There is something The Disillusionment Phase that says most first year teachers burn out or have a crisis around October or November. I see how it can easily happen to any teacher, no matter how “good” they are. I think this type of person focuses so much on what is right in front of them that they can’t see the bigger picture. My bigger picture happened on Friday night at my school’s Halloween party.
I've been working in this (relatively) new advisor position, and it's been a challenge -- hopefully I'll get to write more about that next time. But in one of my advising sessions, the student and I got to talking about Halloween. The next natural step seemed like hosting a party, in this case at my school's dormitory. 

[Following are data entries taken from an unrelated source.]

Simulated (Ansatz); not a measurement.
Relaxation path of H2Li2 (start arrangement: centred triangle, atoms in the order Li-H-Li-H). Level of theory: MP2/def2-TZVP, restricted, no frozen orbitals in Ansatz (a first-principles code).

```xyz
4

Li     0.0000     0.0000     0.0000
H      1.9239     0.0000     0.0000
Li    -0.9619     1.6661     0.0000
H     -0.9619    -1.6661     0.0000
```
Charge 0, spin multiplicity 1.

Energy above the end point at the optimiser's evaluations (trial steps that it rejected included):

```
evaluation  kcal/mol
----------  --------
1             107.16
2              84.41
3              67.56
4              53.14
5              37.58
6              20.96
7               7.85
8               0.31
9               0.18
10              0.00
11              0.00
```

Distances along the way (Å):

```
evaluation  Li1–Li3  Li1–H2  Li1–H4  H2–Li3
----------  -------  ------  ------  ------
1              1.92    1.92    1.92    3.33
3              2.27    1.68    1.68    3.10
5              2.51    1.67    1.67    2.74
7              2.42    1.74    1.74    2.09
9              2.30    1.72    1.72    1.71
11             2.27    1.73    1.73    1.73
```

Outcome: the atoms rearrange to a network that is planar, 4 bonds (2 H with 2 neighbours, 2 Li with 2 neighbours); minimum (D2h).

SO: first off, we had a whole week’s worth of English events that were planned by one of the 12th grade classes. These kids are seriously amazing. They made up games, wrote trivia questions, printed certificates for the winners, and decorated the auditorium, plus so many other things I didn’t even see. All I had to do was show up for the events and say what they told me to say. I’ve never seen this level of dedication in the American school system and I was so impressed. And it wasn’t only one class getting into it! At every event we had a large group of students show up, and at the Halloween party every student wore a costume or painted their face really scary. On Friday we played games at the party and we had too many volunteers each time. I feel like this week sold me on how important it is to work as a group. An individual student nor I by myself could never have accomplished all that we did as a group. I’ll remember this success for a long time, and it will help me the next time I get down about something.
I was really happy at the party and that leaked over into everything else. Along with my fellow PCVs and KOICA volunteers, we have 3 really good projects planned that will come to fruition within the next few months that (hopefully) will make a big impact on the community. I was able to find some nice secondhand boots for a good price. At the market our favorite fruit lady gave us a free apple each. Our German friend invited us over to his apartment last night and we played games. My cilantro is doing well and my water plant has a beautiful pink flower on it. The snow covering the mountains near us is absolutely gorgeous. I ate lunch and spoke Mongolian with the school secretary and we pretty much understood each other. My school has a week break from classes in order to plan for next quarter, so I don’t have to teach at all this week. Yoga class yesterday was great. I just learned that boxing is pretty popular here so I will try to find a class I can attend. There are super cute cats that live under and around our building that we are trying to make friends with. I have the time to learn about the stuff I didn’t have time to learn in college and grad school. I’ve been looking at rental houses in SE Asia for next summer and there are some mind-blowingly amazing options. We can and do talk to our families and friends whenever we want.
There are too many things to be happy about! Sure, there are still plenty of small things we could worry about, but what is the point in that? What I want to say to everyone is: why would you ever choose to focus on the bad when the world is so incredibly full of good things?
I am living my dream, even with the bad things. Eric is amazing enough to live it with me. How many people can say they are truly living their dream right now? I think not so many. And it is hard work and sometimes frustrating or lonely, but no one ever said it would be easy to live a dream. I think it should be hard so you will appreciate it that much more. I know I am an overly optimistic person, but it is such an amazing feeling to be nearly overwhelmed with happiness on a daily basis that I want to share it with everyone so maybe I can help someone else feel it too.